Library Shortcut: cv2.ximgproc.guidedFilter in Practice

The twelve-line implementation above becomes cv2.ximgproc.guidedFilter(guide, src, radius=8, eps=0.02), one line (requires the opencv-contrib-python package). The library version additionally handles color guidance images, which our scalar derivation cannot: a color guide distinguishes regions that differ in hue but match in gray level, noticeably improving results around, say, red-on-green text. It also implements the fast O(N) pipeline with proper border handling and offers cv2.ximgproc.fastGlobalSmootherFilter as a stronger sibling. Twelve-to-one on lines; far more on edge cases handled.

Key Insight: The Guide Need Not Be the Input

The guided filter's deepest feature hides in its signature: the image that supplies the edges (the guide) and the image being filtered can be different images. Filter a noisy no-flash photo guided by its sharp flash twin; smooth a depth map guided by its RGB image; feather a binary segmentation mask guided by the photograph it segments, the trick behind one-line alpha-matting cleanup. This cross-image structure transfer has no analogue among the filters of Section 3.2, and it is why the guided filter, not the bilateral, became the workhorse of computational photography pipelines and the cost-volume filtering used in the stereo matching of Chapter 13.

4. Choosing an Edge-Preserving Smoother Intermediate

Table 3.5.1 places this section's filters alongside their Section 3.2 ancestors. The pattern to internalize: as you move down the table, the filter consults the image content more and the fixed kernel less.
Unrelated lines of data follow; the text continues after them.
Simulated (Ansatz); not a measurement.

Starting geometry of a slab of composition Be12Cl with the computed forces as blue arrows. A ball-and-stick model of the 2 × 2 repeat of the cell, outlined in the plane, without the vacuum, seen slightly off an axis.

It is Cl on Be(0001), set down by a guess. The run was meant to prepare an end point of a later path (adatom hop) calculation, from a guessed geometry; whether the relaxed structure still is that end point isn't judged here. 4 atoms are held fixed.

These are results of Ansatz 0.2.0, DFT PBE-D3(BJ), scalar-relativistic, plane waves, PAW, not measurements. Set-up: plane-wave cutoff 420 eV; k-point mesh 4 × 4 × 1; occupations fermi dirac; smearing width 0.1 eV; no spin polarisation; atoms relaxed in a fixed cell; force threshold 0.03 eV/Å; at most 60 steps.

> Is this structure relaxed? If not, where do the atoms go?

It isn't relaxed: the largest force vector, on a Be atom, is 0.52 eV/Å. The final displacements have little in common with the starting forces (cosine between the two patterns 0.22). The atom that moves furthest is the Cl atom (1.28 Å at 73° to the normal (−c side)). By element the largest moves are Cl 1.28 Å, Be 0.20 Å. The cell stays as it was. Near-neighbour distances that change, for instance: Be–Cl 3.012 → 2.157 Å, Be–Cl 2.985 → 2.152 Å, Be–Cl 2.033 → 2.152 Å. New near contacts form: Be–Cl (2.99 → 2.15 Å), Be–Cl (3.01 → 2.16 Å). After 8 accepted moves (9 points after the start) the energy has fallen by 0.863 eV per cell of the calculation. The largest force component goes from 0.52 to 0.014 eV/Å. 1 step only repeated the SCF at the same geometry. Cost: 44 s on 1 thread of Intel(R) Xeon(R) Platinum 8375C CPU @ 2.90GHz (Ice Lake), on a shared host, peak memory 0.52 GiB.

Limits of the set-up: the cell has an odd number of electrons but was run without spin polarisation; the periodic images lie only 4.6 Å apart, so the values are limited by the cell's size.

Table 3.5.1 The smoothing family, from content-blind to content-adaptive.
FilterWeights depend onEdge behaviorCost per pixelSignature artifact
Box / GaussianPosition onlyBlurs edges (provably)O(k), separableSoft everything
MedianRank orderPreserves steps, rounds cornersO(1) for uint8 (histogram trick)Posterized patches
BilateralPosition + intensity similarityPreserves strong edgesO(k²), approximations existStaircasing, cartoon look
GuidedLocal linear fit to a guidePreserves guide's edgesO(1), radius-independentFaint halos near thin structures

A second decision that arrives immediately in practice: what to do when the noise is too strong for one pass. Iterating the bilateral filter converges toward flat cartoon regions (sometimes desired for stylization, rarely for photography); the better-behaved route for serious denoising is the patch-based and learned methods of Chapter 7, which generalize "similar pixels" to "similar neighborhoods". A third option, anisotropic diffusion (Perona and Malik, 1990), reformulates edge-aware smoothing as a PDE that diffuses heat everywhere except across edges; it is historically important and conceptually elegant, but in production pipelines the one-shot guided filter almost always wins on predictability and speed.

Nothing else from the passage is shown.